I learned a lot riding with Perry. That first ride began the lessons. As we approached a hill, the pace would increase and we would all begin to push. In my mind, I was stronger than the others because I would find myself out in front as we pushed through the middle of the hill. However, as we approached the top of the hill, Perry would accelerate around me to capture the hill first. This proved his strength, as well as his cycling smarts. A deep respect grew very quickly within me for him as a rider.

As the miles accumulated on that and many other rides, he would continue to suck me into these little competitions, only to overtake me at the end. I like to think I'm a pretty smart guy, but it took me a while to figure out what was happening. In fact, at the Donaldson Tuesday night rides, he would tell me not to spend so much time out front - sit back and rest for a little while. My hardheadedness would usually get the better of me and I would forget his advice at the very next ride (where he would pull another 'Perry' and hold my wheel until the very last second where he would accelerate past).

Throughout the training rides leading up to the Ride to Austin, I began to know him off the bike. His sense of humor and sly wit, the love he has for his family and friends. His dedication to excellence in everything he did. The respect I had for him as a rider quickly grew into respect for him as a man. We became real friends.

Perry and I, along with Jeni and Ed rode so many miles together, that as our departure date neared, our P3C3 captain Ron ended up putting us together as the Polka Dot team. We were all really pleased.

The trip to Austin holds a very special place in my heart. Seldom does it happen that such a large group forms with such focus and develops such lasting friendships. We had that focus and I am very proud of what we accomplished - the fund raising and spreading the message. I am very glad to have been able to share this with my Polka Dot team mates. And, with Perry's passing, it means so much more that I was able to share that with him.

Earlier this year, Perry and I met for a short ride from the YMCA - ironic that one of our last (outdoor) rides together would depart from the same location as our first ride together. I remember how great it was to see him. We chatted a lot on that ride, but we also fell right into the rhythm that we developed over those many training miles. I could always count on him to be smooth and steady in his riding. Whether we rode handlebar to handlebar, or in a small pace line, I knew exactly what to expect from him. It felt really comfortable. I told him at the end of the ride how great it was to ride with him again. I had missed it. And yes, he did pull a couple of "Perrys" on me that day as well.

With the cold winter, many of our more recent 'rides' were inside with the indomitable Jeni coaching us through a trainer session. The last time I saw Perry was during and after one of these sessions - the Thursday night before he passed. I got the news on Monday when Jeni called. I was crushed.
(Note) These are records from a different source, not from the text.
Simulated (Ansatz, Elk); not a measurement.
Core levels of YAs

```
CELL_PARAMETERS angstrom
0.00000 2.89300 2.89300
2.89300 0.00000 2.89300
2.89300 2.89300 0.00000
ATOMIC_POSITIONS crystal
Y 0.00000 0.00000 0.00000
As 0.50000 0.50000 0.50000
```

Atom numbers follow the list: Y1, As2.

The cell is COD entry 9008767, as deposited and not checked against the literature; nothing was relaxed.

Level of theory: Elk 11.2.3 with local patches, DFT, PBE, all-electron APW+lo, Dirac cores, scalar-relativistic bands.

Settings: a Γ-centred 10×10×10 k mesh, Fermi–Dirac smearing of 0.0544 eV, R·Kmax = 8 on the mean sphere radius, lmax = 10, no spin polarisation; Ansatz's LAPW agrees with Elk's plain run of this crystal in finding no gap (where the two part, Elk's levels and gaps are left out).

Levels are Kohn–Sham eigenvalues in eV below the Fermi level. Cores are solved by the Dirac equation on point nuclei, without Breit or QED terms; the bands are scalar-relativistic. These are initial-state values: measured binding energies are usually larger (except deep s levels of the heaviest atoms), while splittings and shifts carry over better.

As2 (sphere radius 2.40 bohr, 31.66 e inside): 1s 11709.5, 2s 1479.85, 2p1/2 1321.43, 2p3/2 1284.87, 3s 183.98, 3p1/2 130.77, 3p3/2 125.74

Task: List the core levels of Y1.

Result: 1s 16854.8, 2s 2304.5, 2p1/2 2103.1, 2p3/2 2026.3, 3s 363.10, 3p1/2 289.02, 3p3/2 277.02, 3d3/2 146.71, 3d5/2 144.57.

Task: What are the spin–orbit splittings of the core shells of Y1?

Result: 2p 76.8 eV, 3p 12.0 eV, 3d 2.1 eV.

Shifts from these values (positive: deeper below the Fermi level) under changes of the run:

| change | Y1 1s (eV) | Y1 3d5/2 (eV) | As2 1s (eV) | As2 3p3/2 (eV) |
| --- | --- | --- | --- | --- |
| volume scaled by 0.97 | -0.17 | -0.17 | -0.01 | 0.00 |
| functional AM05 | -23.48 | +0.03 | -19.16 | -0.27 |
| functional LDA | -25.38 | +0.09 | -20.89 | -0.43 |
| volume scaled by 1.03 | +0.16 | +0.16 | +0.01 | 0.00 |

In hard times, family and friends come together. This amazing group of friends who I also consider family immediately reached out to each other to provide support. Tuesday was the
Missing Man Peleton followed by a celebration of Perry's life at Dustin and Jessica's place. The house was packed and there was a lot of hugging. There were tears, but the overall was a very positive reflection on the man we all knew and loved. We shared stories and remembrances. Taylor was there and he shared with us as well. The love in the room far outweighed the sorrow. It was a very fitting event for a man who was always a very positive and upbeat person.

Thursday was the visitation and the line of people who came to pay respects was out the door of the church for hours. The P3C3 family was there in support with several people coming from far away to pay their respects. After, a large group of cyclists gathered at Senior Salsa's Restaurant (next to Ride-On Bicycles where we would go for dinner after the trainer sessions). Again, the show of support was incredible. We took up an entire section of the restaurant. At the head of the table, we left a chair and a beer for Perry. It was very hard as I happened to be sitting next to that empty chair.

It was during this dinner that John Frame approached me about doing something special for the funeral procession. He suggested that we ride our bikes from the church to the gravesite. We spoke to Taylor and made a quick announcement and immediately had more than a half dozen riders.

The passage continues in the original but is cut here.